The Carbon Disclosure project
(www.cdproject.net, CDP) provides a platform,
where organisations can disclose their measured
GHG emissions like ISO14064. This includes
climate change strategies and reduction targets. The
CDP data is available to investors, policy makers,
governments, researchers and the public.
4 REQUIREMENTS FOR A
COMPLETE ASSESSMENT OF
THE IMPACT OF ICT
We found a lot of initiatives of communities and
cities on doing something sustainable and often,
some form of ICT is used. However, not one of them
seemed to be able to answer questions such as
‘which are to most sustainable activities?’, and
‘which of these systems is able to reduce the most
CO2? What about the effects on people and what
about the business case? In short, in order to
compare ICT and ICT applications and advise on
which are the most sustainable choices to make,
none of the frameworks described above did fit our
purpose.
With one of the statements made in Copenhagen
(“nations talk, cities act”) at the background, it
seems appropriate to aim our efforts to the scale of
cities and/or regions. It is the scale at which concrete
measures can be designed, implemented, and
evaluated, often with the help of local companies.
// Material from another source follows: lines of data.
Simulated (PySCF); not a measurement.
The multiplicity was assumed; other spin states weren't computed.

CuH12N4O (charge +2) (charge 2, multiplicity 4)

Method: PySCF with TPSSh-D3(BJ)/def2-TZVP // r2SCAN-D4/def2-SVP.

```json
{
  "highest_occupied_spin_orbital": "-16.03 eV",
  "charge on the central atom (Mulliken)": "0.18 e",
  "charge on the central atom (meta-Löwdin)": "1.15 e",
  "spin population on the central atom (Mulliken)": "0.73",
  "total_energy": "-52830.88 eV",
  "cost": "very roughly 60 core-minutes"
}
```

And, to reduce the carbon footprint of a city or
region, it is not enough to focus on ‘Green IT’ alone:
the ‘Greening by IT’ effects have to be accounted
for as well.
What is needed is a method to make a complete
assessment the sustainability of ICT (applications)
that is able to tell whether solutions such as
videoconferencing, e-invoicing and working at home
really do make a difference. The method should
include not only the direct effects of ICT but also the
indirect and system effects. Direct effects are the
effects of the production and use of ICT; indirect
effects are the effects of the use of ICT on the use of
energy; and system effects are the effect of
behavioural changes or completely different
industrial processes and usage patterns by ICT
(Bomhof, 2009). Sustainable development is defined
by the UN (Brundtland, 1987) as a process of
change in which the exploitation of resources, the
direction of investments, the orientation of
technological development; and institutional change
are all in harmony and enhance both current and
future potential to meet human needs and
aspirations. That implies that all aspects of
sustainability, People, Planet and Profit should be
part of the method since all three are equally
important to create a true sustainable solution.
The method should focus on long term
maximum added value; however that should be the
maximum added value for all aspects of society and
not for individuals and individual companies. That
means that prices should reflect added value and lost
added value to society and that all societal values
and cost should be calculated to the investor. If the
method is able to show the added value and lost
added value of different solutions and options, it will
enable cities, companies and other organisations to
make the most sustainable choices. Research is
currently done to achieve such a method. It can
already be observed that this encourages to bring
together knowledge from various fields (such as,
technological knowledge, labour efficiency &
quality, business modelling, life cycle analysis) and
leads to a better mutual understanding of
representatives from these fields.
5 CONCLUSIONS
A lot of excellent work has been done on assessing
the sustainability effects of ICT-driven initiatives.
However, it is not yet possible to make a sound
comparison between these initiatives in terms of
sustainability effects. We propose building a
framework that takes into account all relevant
aspects of sustainability, people, planet and profit,
and quantify them as much as possible. This
framework also makes a clear distinction between
direct, indirect and system effects.